Black Sabbath Dio lineup reunites under Heaven And Hell name
Black Sabbath guitarist Tony Iommi is taking the band's Dio-era lineup on the road under a new name to support a compilation, a strategic move to avoid market confusion with the original group's planned reunion.
The musicians behind Black Sabbath’s 1980 and 1981 studio albums are reuniting for a UK tour, but they will not perform under the Black Sabbath name. Instead, the lineup featuring guitarist Tony Iommi, bassist Geezer Butler, singer Ronnie James Dio and drummer Vinny Appice will tour as Heaven And Hell.

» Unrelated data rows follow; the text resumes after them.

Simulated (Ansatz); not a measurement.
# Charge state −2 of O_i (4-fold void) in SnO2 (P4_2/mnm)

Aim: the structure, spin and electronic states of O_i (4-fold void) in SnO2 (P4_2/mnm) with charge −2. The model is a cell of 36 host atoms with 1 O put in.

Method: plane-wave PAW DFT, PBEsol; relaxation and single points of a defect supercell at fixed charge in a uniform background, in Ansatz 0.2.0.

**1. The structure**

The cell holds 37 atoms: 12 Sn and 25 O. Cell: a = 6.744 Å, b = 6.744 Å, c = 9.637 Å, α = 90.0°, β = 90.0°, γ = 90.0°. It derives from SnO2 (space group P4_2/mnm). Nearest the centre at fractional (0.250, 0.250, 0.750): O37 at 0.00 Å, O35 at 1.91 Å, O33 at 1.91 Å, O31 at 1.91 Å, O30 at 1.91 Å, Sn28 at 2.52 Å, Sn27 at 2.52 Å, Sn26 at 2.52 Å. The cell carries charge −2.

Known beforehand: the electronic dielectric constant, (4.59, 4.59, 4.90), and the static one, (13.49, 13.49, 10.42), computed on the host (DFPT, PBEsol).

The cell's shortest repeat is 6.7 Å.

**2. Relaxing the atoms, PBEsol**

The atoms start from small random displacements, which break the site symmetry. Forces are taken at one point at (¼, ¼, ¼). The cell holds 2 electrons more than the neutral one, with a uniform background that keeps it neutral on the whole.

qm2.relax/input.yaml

The tour was triggered by a request from Rhino Records. The label was compiling Black Sabbath: The Dio Years and asked Iommi’s management if any unreleased material existed for the package. When none was found, Iommi reached out to Dio for the first time in over a decade to record new tracks.
The decision to use the Heaven And Hell moniker is a deliberate branding exercise to protect Black Sabbath’s commercial core. Iommi, who owns the rights to the band’s name and is the sole member to have appeared on every recording, opted for the alternate name to avoid confusing the market. Ozzy Osbourne’s camp has already stated that the original Osbourne, Iommi, Butler and Bill Ward lineup will tour late next year alongside a new album.
What began as a studio project quickly scaled into a full tour. “At first we only planned on doing two songs, but then two became three, and from there we went to, ‘How about a tour?’” Iommi says. The resulting tracks—Shadow Of The Wind, The Devil Cried and Ear In The Wall—will appear on the Rhino compilation.
Splitting the band’s identity allows Iommi to monetize two distinct eras of the group’s catalogue simultaneously. The Dio era, while sometimes overshadowed by the original 1970s lineup, produced two highly regarded albums that revitalized the band during a period of commercial decline and internal dysfunction.
Dio originally joined the band in 1979 after the group’s output with Osbourne had stalled. “The record company kept asking: ‘Where’s our album?’ Well, we didn’t have it!” Iommi says. “We were coming up with some riffs, but Ozzy just… wasn’t capable of singing to them at the time.”
Bringing in Dio updated the band's sound and rescued the business. “When we came out with Heaven And Hell, Black Sabbath was reborn,” Dio says. Butler notes the commercial logic of the current reunion: “We’d been doing the reunion thing with Ozzy for so long. No disrespect to that, but we’ve got some great songs and this is a great line-up.”
By bifurcating the brand, the band can cater to overlapping but distinct audiences without over-saturating the market under a single banner. For the business behind the music, it represents a calculated expansion of their touring and recording assets.